Early Life and Monasticism
He was born Đorđe (George) Momčilović on April 23, 1875, in Deronje, a village in the Bačka region of Austria-Hungary, the son of Velimir and Persida. After a local primary education he entered monastic life around the age of ten, studying first at Kovilj and Bođani monasteries.
On October 26, 1896, he took monastic vows at Manasija Monastery under Igumen Miron and received the name Rafailo. Metropolitan Mihailo ordained him a hierodeacon on November 23 of the same year.
Iconographer
He pursued formal training in painting in Belgrade, Moscow, and Italy, acquiring his iconographic skills in part from Russian iconographers and becoming an accomplished religious artist.

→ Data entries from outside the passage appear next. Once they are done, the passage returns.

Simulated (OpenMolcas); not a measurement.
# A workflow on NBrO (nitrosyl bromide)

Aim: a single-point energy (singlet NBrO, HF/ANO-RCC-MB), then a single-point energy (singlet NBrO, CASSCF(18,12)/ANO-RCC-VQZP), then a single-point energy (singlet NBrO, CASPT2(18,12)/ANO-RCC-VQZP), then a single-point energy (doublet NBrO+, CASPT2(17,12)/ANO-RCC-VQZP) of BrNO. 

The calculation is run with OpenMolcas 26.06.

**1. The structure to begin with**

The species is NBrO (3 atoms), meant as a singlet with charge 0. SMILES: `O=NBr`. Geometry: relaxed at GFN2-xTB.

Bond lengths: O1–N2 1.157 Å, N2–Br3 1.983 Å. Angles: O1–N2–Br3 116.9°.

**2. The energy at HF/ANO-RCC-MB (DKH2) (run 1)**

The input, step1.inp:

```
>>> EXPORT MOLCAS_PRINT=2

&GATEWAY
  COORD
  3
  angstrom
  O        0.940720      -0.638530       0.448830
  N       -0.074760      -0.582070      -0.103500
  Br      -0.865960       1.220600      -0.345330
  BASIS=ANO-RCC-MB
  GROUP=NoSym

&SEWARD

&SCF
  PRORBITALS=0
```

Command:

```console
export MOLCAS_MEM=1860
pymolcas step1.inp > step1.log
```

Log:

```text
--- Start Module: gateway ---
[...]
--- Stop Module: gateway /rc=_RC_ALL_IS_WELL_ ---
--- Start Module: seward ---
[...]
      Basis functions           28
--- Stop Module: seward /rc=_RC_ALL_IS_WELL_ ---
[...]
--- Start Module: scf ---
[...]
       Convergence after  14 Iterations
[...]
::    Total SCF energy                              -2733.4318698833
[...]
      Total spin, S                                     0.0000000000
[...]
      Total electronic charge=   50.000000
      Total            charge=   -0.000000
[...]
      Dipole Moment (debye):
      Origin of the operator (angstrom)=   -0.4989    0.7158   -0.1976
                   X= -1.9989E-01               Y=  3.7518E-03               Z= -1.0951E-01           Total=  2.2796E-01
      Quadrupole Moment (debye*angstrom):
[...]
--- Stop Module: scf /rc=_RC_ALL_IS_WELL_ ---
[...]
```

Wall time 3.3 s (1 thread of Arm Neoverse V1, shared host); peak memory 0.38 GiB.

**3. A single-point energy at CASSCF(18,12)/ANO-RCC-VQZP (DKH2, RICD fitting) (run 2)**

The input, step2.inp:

His work spanned several decades and included iconostases at Velika Krsna (1902), Rakovica Monastery (1905–6), Pačir and Gornji Kovilj (1908–10), and the Ružica Church in Belgrade (1925–26), as well as single icons, clergy portraits, and landscapes. According to one account he directed financial gains from his work toward the construction of the Church of Saint Sava in Belgrade.
Abbacy at Šišatovac and Martyrdom
During World War II he served as igumen (abbot) and archimandrite of Šišatovac Monastery on Fruška Gora in northern Serbia. The monastery, whose foundation is traditionally attributed to refugee monks from Žiča and which is documented from the mid-16th century, was declared a Monument of Culture of Exceptional Importance in 1990; during the war it suffered heavy damage at the hands of the Ustashe in the Independent State of Croatia.
On August 25, 1941, the Ustashe arrested him together with three other monastics and transported them toward Slavonska Požega, where he endured severe torture including beatings and the removal of his beard. He died on September 3, 1941, in captivity, amid the wartime persecution of Serbs. His burial site has never been discovered.
Glorification and Commemoration
The Serbian Orthodox Church glorified him as a hieromartyr at the turn of the millennium; sources place the proclamation in 1999 and the canonization ceremony in Belgrade in May 2000.
His feast is kept on September 3, the date of his death, which corresponds to August 21 on the Old Style calendar. The OCA Synaxarion lists him on August 21 as both 'Hieromartyr Raphael of Sisatovac' and 'Hieromartyr Raphael of Serbia,' in each case noting that no further biographical information is available. OrthodoxWiki's List of Serbian Saints designates him a venerable-martyr (преподобномученик) of Šišatovac, consistent with his monastic rank as archimandrite-abbot.
Legacy
Beyond his role in the Church, his memory is preserved through his surviving artistic output and through an art colony established in his name in Vojvodina.